Ionomeric polymer transducers exhibit electromechanical coupling capabilities. The transport of charge due to electric stimulus is the primary mechanism of actuation for a class of polymeric active materials known as ionomeric polymer transducers (IPTs). The research presented in this dissertation focuses on modeling the cation transport and cation steady state distribution due to the actuation of an IPT.

Ion transport in the IPT depends on the morphology of the hydrated Nafion membrane and the morphology of the metal electrodes. Recent experimental findings show that adding conducting powders at the polymer-conductor interface increases the displacement output. However, it is difficult for a traditional continuum model based on transport theory to include morphology in the model. In this dissertation, a two-dimensional Monte Carlo simulation of ion hopping has been developed to describe ion transport in materials that have fixed and mobile charge similar to the structure of the ionic polymer transducer. In the simulation, cations can hop around in a square lattice. A step voltage is applied between the electrodes of the IPT, causing the thermally-activated hopping between multiwell energy structures. By sampling the ion transition time interval as a random variable, the system evolution is obtained.

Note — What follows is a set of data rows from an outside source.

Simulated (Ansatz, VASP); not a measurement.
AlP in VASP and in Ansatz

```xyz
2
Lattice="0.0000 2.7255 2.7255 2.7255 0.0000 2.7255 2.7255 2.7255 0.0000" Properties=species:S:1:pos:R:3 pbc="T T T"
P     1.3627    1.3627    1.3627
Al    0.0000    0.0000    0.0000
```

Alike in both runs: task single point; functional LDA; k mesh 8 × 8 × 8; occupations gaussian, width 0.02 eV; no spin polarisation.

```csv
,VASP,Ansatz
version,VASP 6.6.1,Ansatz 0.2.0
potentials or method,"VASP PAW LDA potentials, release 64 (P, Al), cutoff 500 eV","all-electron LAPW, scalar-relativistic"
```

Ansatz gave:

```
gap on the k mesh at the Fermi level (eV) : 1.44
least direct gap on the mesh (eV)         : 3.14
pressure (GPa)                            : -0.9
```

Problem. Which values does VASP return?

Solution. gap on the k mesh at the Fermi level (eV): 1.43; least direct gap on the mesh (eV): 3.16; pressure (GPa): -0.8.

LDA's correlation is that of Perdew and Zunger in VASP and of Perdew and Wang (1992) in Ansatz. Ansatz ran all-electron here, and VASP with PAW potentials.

Conducting powder spheres have been incorporated into the Monte Carlo simulation. Simulation results demonstrate that conducting powders increase the ion conductivity. Successful implementation of parallel computation makes it possible for the simulation to include more powder spheres to find out the saturation percentage of conducting powders for the ion conductivity. To compare simulation results with experimental data, a multiscale model has been developed to increase the scale of Monte Carlo simulation. Both transient responses and steady state responses show good agreement with experimental measurements.